Twelve years ago this week, a ragtag band of anarchists from New York Street set out to occupy Wall Street, the beating heart of Global Capitalism.

This movement started strong, capturing the imagination of millions before fizzling out, leaving a bad taste in everyone’s mouth.

Because of how disappointing the movement ultimately was, many people who participated in it don’t like to talk about it. I am one of those people.

Now that it’s been 12 years, though, I think that it’s high time we did a post-mortem.

Why, you ask? Well, for one thing, because it’s the last mass movement in the U.S. that everyone can agree wasn’t a psy-op. Although this might seem unbelievable to many of you, I think that the Occupy Movement already scared the shit of the Powers That Shouldn’t Be…. for about fifteen minutes.

This makes sense when you consider the fact that many powerful U.S. think tanks were predicting widespread civil unrest following the banker bailouts of 2008. After all, many formerly-middle-class Americans were hopelessly indebted, poor, unemployed or underemployed, and precariously housed.

Soon enough, it became apparent that the Occupy movement suffered from a lack of vision, a lack of strategy, and a lack of basic political literacy.

To be fair, I can’t speak knowledgeably about Occupy in general - I can only speak about my experience, which was just with one encampment, Occupy Ottawa.

I know that other people had different experiences. Occupy Toronto is very fondly remembered by many people, and I do not mean to portray the whole Occupy movement as one big failure.

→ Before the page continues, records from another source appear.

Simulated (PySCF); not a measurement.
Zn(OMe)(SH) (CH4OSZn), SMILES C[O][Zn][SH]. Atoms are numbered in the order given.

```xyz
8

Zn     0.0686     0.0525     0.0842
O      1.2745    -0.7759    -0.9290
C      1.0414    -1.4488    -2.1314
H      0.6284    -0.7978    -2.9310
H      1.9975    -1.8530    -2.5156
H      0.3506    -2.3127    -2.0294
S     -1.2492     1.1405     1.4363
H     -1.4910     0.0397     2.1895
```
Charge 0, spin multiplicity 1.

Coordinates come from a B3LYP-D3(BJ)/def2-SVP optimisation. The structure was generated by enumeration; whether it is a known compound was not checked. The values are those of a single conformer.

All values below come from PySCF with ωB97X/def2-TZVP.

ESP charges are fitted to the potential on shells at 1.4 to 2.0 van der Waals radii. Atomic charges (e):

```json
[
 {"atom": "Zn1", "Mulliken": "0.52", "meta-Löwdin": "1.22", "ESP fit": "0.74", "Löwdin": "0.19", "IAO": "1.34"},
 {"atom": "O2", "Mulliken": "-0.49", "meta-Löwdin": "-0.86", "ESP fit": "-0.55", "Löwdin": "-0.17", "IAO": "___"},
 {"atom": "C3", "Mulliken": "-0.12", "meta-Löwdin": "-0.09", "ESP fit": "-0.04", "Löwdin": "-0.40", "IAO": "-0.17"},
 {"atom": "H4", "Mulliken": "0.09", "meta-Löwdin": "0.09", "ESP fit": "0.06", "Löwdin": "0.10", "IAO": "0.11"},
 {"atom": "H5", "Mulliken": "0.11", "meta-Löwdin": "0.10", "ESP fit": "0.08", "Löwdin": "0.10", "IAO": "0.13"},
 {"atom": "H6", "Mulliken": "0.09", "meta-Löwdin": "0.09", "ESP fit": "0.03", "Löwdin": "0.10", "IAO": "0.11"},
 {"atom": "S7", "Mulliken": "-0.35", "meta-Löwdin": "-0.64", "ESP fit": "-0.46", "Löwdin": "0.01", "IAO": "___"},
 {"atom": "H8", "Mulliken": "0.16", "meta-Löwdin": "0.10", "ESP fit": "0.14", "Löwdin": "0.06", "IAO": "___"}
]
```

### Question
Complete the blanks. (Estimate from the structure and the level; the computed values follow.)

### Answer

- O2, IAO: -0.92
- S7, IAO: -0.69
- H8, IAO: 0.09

That said, as a political movement it fizzled out pretty quickly. I personally feel like there was a concerted part on the part of the U.S. national security state to disrupt the movement, using ideological subversion, weaponized rape accusations, delegitimizing narratives promoted by mainstream media, and many other tactics. This are all part of what I call the New COINTELPRO.

AN AUTOPSY OF THE OCCUPY MOVEMENT

So what went wrong? It really did seem like a window of possibility had opened up in September 2012. What could we have done differently? And how can we learn from both the successes and failures of the Occupy Movement? How can we best prepare for the next mass movement which aims to challenge the Empire on its own turf?

As I have said before, I think that there are two possibilities for the near-term future of America - Revolution or Civil War.

I also think that we need to understand that the death of the Occupy Movement was also a key moment in the slow death of the U.S. left, which suffered a debilitating stroke on 9/11 and gave up the ghost in March 2020.

Partly, my message will be directly to those who still identify as leftists. It’s time to face the truth. The U.S. Left is dead as a doorknob. If we want to organize mass movements in the New Normal, that means we’re going to have to take the whole idea of the Left-Right political divide and chuck it in the “Fuck It” bucket.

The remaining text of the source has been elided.